During this year, I've been pushed to do way more research into minute things than ever before. This is because I've had to do a lot of writing, and I have to have good information to back-up everything I write down. More often than not, this is very hard, because I can't get to the right information.
I want to write this blog about a dilemma that I've found within myself: how internal thoughts not only translate to physical actions, but also the relationship or disconnect between how a person thinks others think of him and how people actually think of him, and how that uninformed internal voice blocks a person from opportunities. A good example is when I was a freshman and new to the school, I automatically told myself that everyone already had their friends, and that I wasn't who anyone would want as a friend. And now, as a junior, I can see that I was not only mistaken, but that I've been ridiculously rude to people around me because my internal mindset convinced me that I wasn't enough to be friends with them. With a little more courage or confindence, I could have had plenty of friends, but I didn't, and I don't.

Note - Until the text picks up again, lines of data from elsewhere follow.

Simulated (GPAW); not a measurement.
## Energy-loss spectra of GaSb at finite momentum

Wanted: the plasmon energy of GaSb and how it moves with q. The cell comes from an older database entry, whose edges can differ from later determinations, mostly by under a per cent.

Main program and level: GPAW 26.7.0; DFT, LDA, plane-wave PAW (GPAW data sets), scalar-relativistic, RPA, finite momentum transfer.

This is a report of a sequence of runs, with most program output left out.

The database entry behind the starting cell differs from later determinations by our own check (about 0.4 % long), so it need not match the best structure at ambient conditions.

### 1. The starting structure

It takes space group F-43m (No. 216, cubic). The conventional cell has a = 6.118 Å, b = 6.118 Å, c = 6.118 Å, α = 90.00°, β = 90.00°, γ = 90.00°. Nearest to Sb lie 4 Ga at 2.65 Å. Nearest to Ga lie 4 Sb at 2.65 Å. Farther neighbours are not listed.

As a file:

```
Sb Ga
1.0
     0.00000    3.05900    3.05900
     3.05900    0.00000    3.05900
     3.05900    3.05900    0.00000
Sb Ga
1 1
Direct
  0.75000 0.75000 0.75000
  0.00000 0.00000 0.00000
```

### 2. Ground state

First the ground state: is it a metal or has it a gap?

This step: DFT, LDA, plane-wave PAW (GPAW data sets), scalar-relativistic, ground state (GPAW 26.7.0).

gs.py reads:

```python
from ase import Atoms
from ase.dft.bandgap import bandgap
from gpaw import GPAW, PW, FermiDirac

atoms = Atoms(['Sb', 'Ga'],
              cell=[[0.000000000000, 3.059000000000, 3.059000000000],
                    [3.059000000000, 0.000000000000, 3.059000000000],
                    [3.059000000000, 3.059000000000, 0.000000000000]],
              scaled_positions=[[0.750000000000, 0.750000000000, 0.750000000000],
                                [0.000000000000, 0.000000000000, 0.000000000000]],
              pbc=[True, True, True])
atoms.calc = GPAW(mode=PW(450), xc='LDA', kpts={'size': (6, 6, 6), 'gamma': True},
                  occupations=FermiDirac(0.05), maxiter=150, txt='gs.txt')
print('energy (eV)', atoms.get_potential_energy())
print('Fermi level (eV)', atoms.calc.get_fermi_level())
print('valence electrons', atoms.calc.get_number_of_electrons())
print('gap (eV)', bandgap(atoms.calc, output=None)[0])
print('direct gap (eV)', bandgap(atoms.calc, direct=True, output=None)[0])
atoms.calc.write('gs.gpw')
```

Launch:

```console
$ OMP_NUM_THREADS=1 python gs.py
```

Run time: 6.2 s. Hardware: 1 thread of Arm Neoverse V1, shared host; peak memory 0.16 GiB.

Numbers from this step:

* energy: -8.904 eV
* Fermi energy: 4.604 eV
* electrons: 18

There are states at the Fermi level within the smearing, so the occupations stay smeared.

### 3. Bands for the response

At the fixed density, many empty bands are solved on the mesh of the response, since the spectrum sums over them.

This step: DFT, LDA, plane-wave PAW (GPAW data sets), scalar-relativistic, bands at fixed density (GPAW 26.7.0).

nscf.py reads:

My internal voice was subduing my external possibilities. So I tried to research this concept, and came up in a field of philosophy and psychology I couldn't hope to understand. There is one guy, Franz Brentano, who somewhat mapped this relationship between the internal and external forces in his concept of intentionality. He basically says, in much more eloquent words, that our thoughts have objects that they are directed toward. Our thoughts have content, as he said: "Every mental phenomenon includes something as object within itself, although they do not all do so in the same way. In presentation something is presented, in judgement something is affirmed or denied, in love loved, in hate hated, in desire desired and so on." My thoughts that I was sub-par to all the other 14 year olds around me led me to create content that influenced my external world poorly. This idea of intentionality connects to my mind-body problem, in that the content I create in my head is sometimes completely unfounded in the external world.
Perhaps I am in a good place though, because even if questions aren't answered, asking them is a better alternative than not seeing that there are questions to be asked.